Italian Prime Minister Enrico Letta to resign
Italy’s prime minister, Enrico Letta, will step down on Friday after the leadership of his centre-left party deserted him for Matteo Renzi – a telegenic and smooth-talking rival who cites Tony Blair as a role model and now looks likely to become the country’s youngest premier in modern history.
At the conclusion of a power struggle between the two Democratic party (PD) heavyweights, Letta issued a statement on Thursday night saying he would tender his resignation to President Giorgio Napolitano on Friday at the Quirinale palace.
Minutes before, the PD’s national committee had voted by 136 votes to 16, with two abstentions, to back a motion put forward by Renzi, the party leader and mayor of Florence, calling for a new government capable of opening “a new phase” of reform and pulling the eurozone’s third-largest economy “out of the quagmire”.
While it did not directly refer to Renzi, there was no doubt who the party would be backing as Letta’s successor. Although the outcome is not certain, Renzi, aged just 39, is now expected to be asked by 88-year-old Napolitano to form a new government without Italy returning to the polls for the second time in as many years.
In doing so, the man nicknamed Il Rottamatore – “the scrapper” – who has built up a substantial fan base by rejecting so-called “old politics” and its backroom deals, would become Italy’s third prime minister in less than three years to take power without having been voted in.
As much as his many supporters wanted to see him eventually take power, a staffetta – or relay-race – with Letta was not the way in which they expected him to do it.
In a speech to the PD leadership, Renzi acknowledged that there were problems inherent in the strategy, describing it as “a difficult choice” full of risk. But, he said, an election now, under the country’s existing electoral laws – which helped create deadlock following last year’s vote – would be pointless. And the risk of forming a new administration would be worthwhile if it led to one that could last until 2018 and drive through the constitutional, electoral and bureaucratic reforms the country needed, he argued.
“This is not a matter of a relay or a non-relay. A relay is when you go in the same direction and at the same speed, not when you try to change the speed,” he said.
Many had accused him of excessive ambition, he noted, but added: “Today we have to have a huge ambition, which is to think that Italy cannot exist for the coming months and coming years in a situation of uncertainty, instability, quagmire, hesitation.”
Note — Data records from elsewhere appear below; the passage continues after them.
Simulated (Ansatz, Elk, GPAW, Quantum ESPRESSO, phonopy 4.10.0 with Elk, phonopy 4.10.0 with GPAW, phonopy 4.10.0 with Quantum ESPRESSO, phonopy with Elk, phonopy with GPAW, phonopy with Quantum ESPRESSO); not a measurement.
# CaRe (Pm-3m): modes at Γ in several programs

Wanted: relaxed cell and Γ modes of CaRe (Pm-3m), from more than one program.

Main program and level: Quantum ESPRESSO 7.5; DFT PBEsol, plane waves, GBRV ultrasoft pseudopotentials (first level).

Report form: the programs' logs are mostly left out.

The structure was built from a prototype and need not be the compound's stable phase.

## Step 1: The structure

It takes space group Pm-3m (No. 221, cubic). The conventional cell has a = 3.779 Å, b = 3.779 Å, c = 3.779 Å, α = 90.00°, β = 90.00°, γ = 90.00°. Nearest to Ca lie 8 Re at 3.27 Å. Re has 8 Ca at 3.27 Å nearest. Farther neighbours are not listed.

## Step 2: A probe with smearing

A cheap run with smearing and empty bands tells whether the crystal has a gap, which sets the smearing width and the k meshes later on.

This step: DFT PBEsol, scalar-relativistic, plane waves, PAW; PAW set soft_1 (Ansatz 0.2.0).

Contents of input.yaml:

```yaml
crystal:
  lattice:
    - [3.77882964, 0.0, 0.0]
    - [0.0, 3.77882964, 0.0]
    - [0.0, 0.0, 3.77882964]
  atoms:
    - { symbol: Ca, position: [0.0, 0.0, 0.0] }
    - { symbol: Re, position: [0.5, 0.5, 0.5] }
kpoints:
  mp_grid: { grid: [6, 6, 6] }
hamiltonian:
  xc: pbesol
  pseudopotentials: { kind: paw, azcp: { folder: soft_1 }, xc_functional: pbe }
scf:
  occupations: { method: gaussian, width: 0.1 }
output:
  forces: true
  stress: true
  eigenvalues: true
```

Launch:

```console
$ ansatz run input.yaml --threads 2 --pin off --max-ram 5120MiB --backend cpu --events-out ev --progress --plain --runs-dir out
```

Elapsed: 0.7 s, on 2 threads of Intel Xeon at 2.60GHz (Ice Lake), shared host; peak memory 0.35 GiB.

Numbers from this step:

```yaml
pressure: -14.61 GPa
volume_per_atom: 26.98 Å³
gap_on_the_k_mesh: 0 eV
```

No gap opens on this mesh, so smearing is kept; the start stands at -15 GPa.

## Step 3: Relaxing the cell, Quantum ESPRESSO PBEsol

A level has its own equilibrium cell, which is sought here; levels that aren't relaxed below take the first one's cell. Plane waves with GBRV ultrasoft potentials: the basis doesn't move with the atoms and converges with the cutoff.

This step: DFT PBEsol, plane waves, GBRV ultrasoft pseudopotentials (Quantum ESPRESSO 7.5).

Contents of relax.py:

Struggling to emerge from its worst post-war recession, Italy has near-record levels of unemployment, with more than 41% of young people out of work, and a public debt of more than €2tn (£1.6tn). Critics say Letta’s government, which started life as an unwieldy left-right coalition with Silvio Berlusconi’s PdL party and faced almost daily tensions and divisions, has been largely unable to present credible solutions.
On Wednesday evening, while – as one Italian newspaper put it – Letta was feeling the guillotine rise above him, the mild-mannered former MEP kicked back against his critics and Renzi, presenting a new agenda for reform in 2014 and defending his government’s economic record, saying the country was starting to see signs of recovery.
But it was not enough to convince his opponents, or at least most of those in the PD who had until now backed him. Letta, whose high point in government arguably came in October, when he emerged victorious from a showdown with Berlusconi that prompted the billionaire’s exit from the coalition, stayed away from the PD meeting.
“Following the decisions taken today in the national committee of the Democratic party, I have informed the president, Giorgio Napolitano, of my desire to go to the Quirinale tomorrow to tender my resignation as prime minister,” he said in his statement on Thursday night.
Almost immediately, Renzi was given a reminder of the difficulties that lie ahead in the creation of any future government when Angelino Alfano, leader of the New Centre Right (NCD) party in coalition with Letta, told journalists that if Renzi’s executive did not offer the right “political conditions” for them, “we will say no to the birth of a new government”.
“We are not in love with the idea of a legislature lasting until 2018,” he added, saying the government would either have to do “great things” or call an election.
In turn, the Left Ecology Freedom (SEL) party that was in opposition to Letta’s government but had been thought more likely to join with Renzi, made it clear it would have nothing to do with a coalition that included the NCD.
The comments appeared to underline warnings from those who see no reason why Renzi should find the same deeply divided parliament any fairer going for reform than Letta did.
“It remains to be seen whether the move will make a real difference – and there are risks involved,” said Vincenzo Scarpetta of the Open Europe thinktank. “Renzi is likely to face the same political logjam which ultimately cost Letta his job, and will be exposed to fierce criticism, especially from the Five Star Movement, for being the third prime minister in a row to take power without winning an election.”
Letta was parachuted into power last April after Pier Luigi Bersani, the then PD leader, failed to entice Beppe Grillo’s anti-establishment movement into a coalition. Letta then formed a coalition with Berlusconi – a decision which cost him the support of many in his party.